Client balances increased 6% to $2.5 trillion as of Dec. 31, thanks to both higher market levels and net inflows; $2.03 trillion of the balances are held in Merrill Lynch accounts. The unit’s assets under management totaled $903 billion. Long-term asset flows were $9.4 billion in Q4 and $49.8 billion for the year.

BofA-Merrill says asset management fees grew 16% from a year ago to hit $2.1 billion, while average loan balances expanded 7% to $123.5 billion.

The unit’s total number of wealth advisors increased by 714 advisors from the year-ago quarter and 192 from the third quarter to reach 17,231, and “full-year attrition levels were at historical lows since the Merrill Lynch merger,” the bank said in a statement. The number of financial advisors in the unit was 16,035, up from 15,317 a year ago and from 15,867 in Q3.

Excluding advisors in consumer and business banking, the number of advisors was 14,085 in Q4, an increase from 13,772 a year earlier and from 13,999 in the prior quarter.

Productivity of these Merrill Lynch reps, as measured by average yearly fees and commissions, was roughly $1.07 million in the fourth quarter, down slightly from $1.08 million in Q3 but up from $1.04 million in Q4’13. (UBS Americas’ advisors topped this Q4 production level.)

US Trust currently includes 2,155 advisors, which are not included in the figures for BofA-Merrill reps.

Morgan Stanley

Morgan Stanley’s Wealth Management operations had net revenues of $3.8 billion in Q4, an 8% jump from the prior quarter and a 2% increase from last year. Net income for the group was $736 million, which was down 8% sequentially but up 3% year over year, giving it a 19% pretax margin for Q4’14.

For the year 2014, though, the pre-tax profit margin was 20% on net income of about $3.2 billion compared with a pretax margin of 18% in 2013 on net income of roughly $1.5 billion. Revenue for the unit grew 5% to $14.9 billion.

“Wealth Management continues to improve,” said CEO James Gorman on an analysts call, according to Reuters, and is “on a clear path” to hit 22%–25%.

Fee-based asset flows at Morgan Stanley in the period ending Dec. 31 were $20.8 billion. Total client assets stand at $2.025 trillion, of which $785 billion—or 39%—are in fee-based accounts.

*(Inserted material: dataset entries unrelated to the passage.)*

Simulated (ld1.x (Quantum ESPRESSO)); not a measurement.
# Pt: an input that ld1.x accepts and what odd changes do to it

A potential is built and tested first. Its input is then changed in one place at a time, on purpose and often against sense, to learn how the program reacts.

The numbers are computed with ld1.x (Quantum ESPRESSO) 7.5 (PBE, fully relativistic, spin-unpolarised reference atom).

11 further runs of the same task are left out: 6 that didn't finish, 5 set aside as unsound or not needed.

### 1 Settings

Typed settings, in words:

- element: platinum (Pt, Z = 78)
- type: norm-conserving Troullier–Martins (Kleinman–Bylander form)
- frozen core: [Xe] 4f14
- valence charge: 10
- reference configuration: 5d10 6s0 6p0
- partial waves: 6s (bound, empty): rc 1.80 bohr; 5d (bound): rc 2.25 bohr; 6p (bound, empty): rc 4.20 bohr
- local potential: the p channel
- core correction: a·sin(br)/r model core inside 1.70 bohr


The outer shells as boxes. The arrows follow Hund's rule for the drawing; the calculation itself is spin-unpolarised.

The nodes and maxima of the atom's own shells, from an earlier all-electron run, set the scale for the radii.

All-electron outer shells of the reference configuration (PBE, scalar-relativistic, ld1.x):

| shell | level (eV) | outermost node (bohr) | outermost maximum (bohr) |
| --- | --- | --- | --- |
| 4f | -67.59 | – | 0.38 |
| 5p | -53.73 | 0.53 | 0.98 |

Average assets per advisor are $126 million as of Dec. 31, and advisors had average quarterly fees and commissions of $944,000 in Q4’14. The number of reps at Morgan Stanley dropped to 16,076 in Q4’14, down from 16,162 in Q3’14 and 16,456 in Q4’13.

Wells Fargo

The San Francisco-based company’s Wealth, Brokerage and Retirement unit had net income of $514 million, down $36 million, or 7%, from third quarter of 2014, but up about 5% from $491 million in the year-ago period.

Revenue for the unit was $3.6 billion, though, up $94 million from the prior quarter and $209 million for Q4’13. The unit experienced “strong growth in asset-based fees and higher net interest income [which] were partially offset by lower gains on deferred compensation plan investments (offset in compensation expense) and lower brokerage transaction revenue,” it said in a statement.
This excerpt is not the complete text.